Over 25 years ago I was a part of a small group using the Navigators 2-7 Bible study and scripture memorization system. It's amazing what has stuck from that series. Even though I've done little to no scripture memorization since then, I can still remember many of the verses I learned back then. When I consider how much I have forgotten since then this is a minor miracle. I cannot even remember everyone that was in that small group.

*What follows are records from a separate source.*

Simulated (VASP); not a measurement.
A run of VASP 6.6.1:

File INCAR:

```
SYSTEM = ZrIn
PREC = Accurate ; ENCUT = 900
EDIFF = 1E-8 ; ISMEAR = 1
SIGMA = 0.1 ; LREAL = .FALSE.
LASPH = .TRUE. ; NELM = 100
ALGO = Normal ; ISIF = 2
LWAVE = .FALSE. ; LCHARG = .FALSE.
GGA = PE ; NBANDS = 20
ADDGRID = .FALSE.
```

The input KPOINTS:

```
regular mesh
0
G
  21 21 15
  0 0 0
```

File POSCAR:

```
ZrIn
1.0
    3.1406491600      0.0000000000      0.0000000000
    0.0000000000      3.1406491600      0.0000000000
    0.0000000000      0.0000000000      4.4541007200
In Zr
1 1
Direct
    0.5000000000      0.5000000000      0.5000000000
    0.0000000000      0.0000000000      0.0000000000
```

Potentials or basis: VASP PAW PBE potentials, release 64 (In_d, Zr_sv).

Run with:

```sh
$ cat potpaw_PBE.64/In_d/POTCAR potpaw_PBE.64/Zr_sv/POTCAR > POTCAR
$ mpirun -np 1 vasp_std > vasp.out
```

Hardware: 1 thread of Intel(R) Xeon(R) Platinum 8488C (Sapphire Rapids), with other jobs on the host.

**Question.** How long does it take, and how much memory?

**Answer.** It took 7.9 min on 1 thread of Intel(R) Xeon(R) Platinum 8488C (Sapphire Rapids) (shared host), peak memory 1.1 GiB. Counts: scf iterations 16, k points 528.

One of the things we did as a group then, whether recommended by Navigators or done on our own initiative, was to go to a wooded local state park, spread out, and armed with nothing but a Bible, spend a half day in prayer. Alone. I assume I did pray and read my Bible, but I remember thinking that I'd never make it, that I would have nothing to do at some point. I'm sure at that time in my life (well, and often since) I'd never prayed more than 20 minutes at one time , and then not often that much. I remember how quiet it was, about fighting the thought that we were wasting time, but then enjoying the simple solitude and opportunity to talk to God about literally everything I could think of and then some, and then, finally, when I couldn't do that any longer, to meditate on scripture and listen to the world around me. It was an unusual experience. (And keep in mind this was before cell phones and the Internet or even computers for that matter were in widespread use.) Could I do the same now?
Solitude is a way of being powerless before God, of giving up our striving to please God or anyone else. At the end of solitude there is no product you can point to, nothing you have actually accomplished (nothing to be proud of, really). And when you finish talking to God, when you get all that out of the way, you can finally just shut up and listen. We live in a state of perpetual distraction, unable to simply be still. Like Moses, Elijah, Job, or Isaiah, when we worship our best is when we simply bow before him and rest.
Maybe a dark closet is the best place, after all. Not much there to distract.